The interrelated system of fixed prices, intrasectoral and intersectoral reallocation of financial resources, and subsidization became the cornerstone of the Soviet economy and the basis of the budget. In time, although its rigidity came to be increasingly recognized, attempts at reform were made difficult by the realization that it would be very difficult to “improve” one element within the system while leaving the rest unchanged. For instance, in 1987 a Law on State Enterprises was adopted with the intention of promoting decentralization and giving enterprises greater managerial independence and autonomy concerning investment decisions, wage policy, utilization of profits, and so on. The main consequence of the policy, however, appears to have been the rapid growth of wages, the concomitant shortages, and a fairly extensive process of state asset expropriations by the increasingly autonomous managers, without any measurable improvements in efficiency, quality, or even physical output. Other measures adopted at various times aimed at “tightening labor discipline,” reducing the energy intensity of production, and better directing investment to foster retooling and modernization of the industrial sector and improving the quality of output were of limited success, given the system’s overriding need to fulfill production targets within a reasonably consistent matrix of inputs and outputs. While this period also witnessed some of the first manifestations of “glasnost,” perceptions of continued drops in living standards also led to widespread public frustration and disappointment.

In parallel to what could otherwise be described as half-hearted, piecemeal (and at times inconsistent) attempts at reform, the macroeconomic climate in the Soviet Union worsened in the second half of the 1980s and in 1990–91. Fiscal pressures emerged on a number of fronts. On the revenue side, under the greater autonomy conferred to enterprises by the 1987 Law on State Enterprises, profit transfers remitted to the budget fell. Declining oil production and world market prices for energy (especially intense in 1986) also had a negative effect on budgetary revenues. Although prompted by legitimate public health concerns, the antialcohol campaign launched in 1985 sharply reduced turnover tax receipts.4 On the expenditure side, the government raised procurement prices on agricultural products a number of times without concomitant increases in retail prices, leading to automatic upward adjustments in budgetary subsidies. Cleanup costs in the aftermath of the Chernobyl disaster in 1986 and social and humanitarian assistance following the earthquake in Armenia in 1988, together with periodic increases in pensions and other components of social expenditure, all contributed to a significant widening of the fiscal deficit. In addition, a tug-of-war began in 1990 between the Russian Federation government and the Union government (U.S.S.R.) to establish jurisdiction and fiscal control over the enterprise sector. The chief weapons in this process were the promise of lower tax rates for enterprises that switched allegiance, more generous subsidies, and, by 1991, Central Bank of Russia credits on highly favorable terms. By the spring of 1991, the bulk of Union enterprises located on Russian Federation territory had been reclassified as “Russian.”
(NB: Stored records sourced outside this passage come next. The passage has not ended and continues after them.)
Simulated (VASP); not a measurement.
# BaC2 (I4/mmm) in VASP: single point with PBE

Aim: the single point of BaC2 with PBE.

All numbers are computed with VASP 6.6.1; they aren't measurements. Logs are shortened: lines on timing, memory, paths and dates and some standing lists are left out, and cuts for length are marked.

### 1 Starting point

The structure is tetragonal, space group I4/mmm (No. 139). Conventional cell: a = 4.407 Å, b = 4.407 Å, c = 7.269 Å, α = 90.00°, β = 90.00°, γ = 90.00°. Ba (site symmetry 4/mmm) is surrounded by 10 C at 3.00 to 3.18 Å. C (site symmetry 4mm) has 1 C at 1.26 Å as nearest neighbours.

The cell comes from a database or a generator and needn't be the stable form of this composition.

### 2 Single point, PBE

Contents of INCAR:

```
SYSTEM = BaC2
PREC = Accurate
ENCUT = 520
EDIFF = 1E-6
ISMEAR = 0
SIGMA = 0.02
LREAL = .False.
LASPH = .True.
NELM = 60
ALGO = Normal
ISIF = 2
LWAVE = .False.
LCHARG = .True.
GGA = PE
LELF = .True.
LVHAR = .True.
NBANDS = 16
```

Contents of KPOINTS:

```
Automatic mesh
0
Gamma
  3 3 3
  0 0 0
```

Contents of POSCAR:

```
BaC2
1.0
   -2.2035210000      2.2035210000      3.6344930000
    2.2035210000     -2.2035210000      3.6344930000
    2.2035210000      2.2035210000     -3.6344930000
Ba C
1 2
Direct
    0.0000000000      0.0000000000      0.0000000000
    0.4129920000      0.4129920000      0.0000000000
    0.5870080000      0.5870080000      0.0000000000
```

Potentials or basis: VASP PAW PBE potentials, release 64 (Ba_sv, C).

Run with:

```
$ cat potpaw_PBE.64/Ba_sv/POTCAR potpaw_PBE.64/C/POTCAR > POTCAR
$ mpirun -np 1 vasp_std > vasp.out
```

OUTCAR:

At the end of 1991, the fiscal deficit had set new records (close to 30 percent of GDP), the bulk of it financed by monetary emission, leading to a sharp rise in the ratio of M2 to GDP, to well over 70 percent.5 At the same time, the rapid growth of real wages had led to strong demand pressures that, in the context of fixed prices, intensified shortages and the proverbial long lines. The fall in export revenues associated with lower oil production, the collapse of trading arrangements among member countries of the Council for Mutual Economic Assistance (CMEA), the rapid expansion of external debt during the second half of the 1980s, and the utilization of virtually the entire stock of foreign exchange reserves precipitated a balance of payments crisis characterized by growing external payments arrears, a drying up of loan disbursements, and a sharp contraction of imports and output.6 A point worth making is that a (perhaps unintended) consequence of the battle for control of the enterprise sector was the creation of an environment in which the discretionary granting of tax concessions came to be perceived as a legitimate means to achieve other ends (for example, in 1991, political support) and enterprises were made to see clearly the benefits of lobbying the government for various forms of financial support. Akin to a soft budget constraint, the early establishment of such patterns of behavior may have had a direct bearing on Russia’s subsequent attempts at financial stabilization (see Section III).

Price liberalization in early 1992 effectively permanently disabled the command structure at the basis of the planned economy and made it possible, at least in theory, to move quickly to a decentralized system of prices that would reflect relative scarcities in the marketplace. However, the initial assumption that free prices and the concomitant elimination of subsidies, together with large cuts in public investment and defense and increased revenues associated with the introduction of a value-added tax (VAT), would rapidly lead to budget balance in the course of 1992 proved unduly optimistic. Key prices in the economy were not liberalized fully (for example, energy),7 thereby depriving the budget of an important source of revenue. The authorities and other observers of the Russian economy underestimated the magnitude of subsidization as well as the extent to which such subsidization, inefficient as it was, had come to acquire social protection elements. Perhaps more important, the authorities’ stabilization objectives were undermined by the lack of broad-based support for the reform strategy, particularly at the enterprise level. By the spring of 1992, important concessions began to be made to enterprise managers and regions (for example, Northern Territories), mainly in the form of subsidized credits to agriculture and industry as well as by a general slowdown in the pace of structural reform in other areas. Contrary to initial expectations, far from achieving budget balance, the consolidated budget deficit in 1992, including many quasi-fiscal operations of the central bank incorporated into the budget during 1993–95, was probably well in excess of 50 percent of GDP,8 the monthly rate of inflation soared to close to 30 percent in the last quarter of 1992, making the subsequent task of financial stabilization considerably harder than had been anticipated at the outset of the reforms.

1

For a comprehensive overview, see Wolf (1985).

2

The very notion of a “state budget” was to a large extent arbitrary as it did not incorporate various articles of spending under the control of the state; since there was no other term, this term was used, inaccurately and misleadingly, to mean aggregate spending by the state.

3

The financial plan not only endorsed the allocation of the financial resources of the enterprises but provided for a more complex process of coordinating prices, subsidies, and centralized investment distributed among the enterprises in the sector and among different sectors.

4

Tax revenue from alcohol products amounted to some 20 percent of total tax revenue.

6

For a detailed discussion of growing Soviet economic problems in the late 1980s, see the three-volume A Study of the Soviet Economy, 1991, jointly published by the International Monetary Fund, the World Bank, the Organization for Economic Cooperation and Development (OECD), and the European Bank for Reconstruction and Development. The main elements of this external crisis are also presented in Christensen (1994).

7

Because of the existence of export quotas on crude oil, effective price liberalization for oil did not take place until 1995.

8

On some of the problems associated with measures of the fiscal deficit during this period, see Section IV.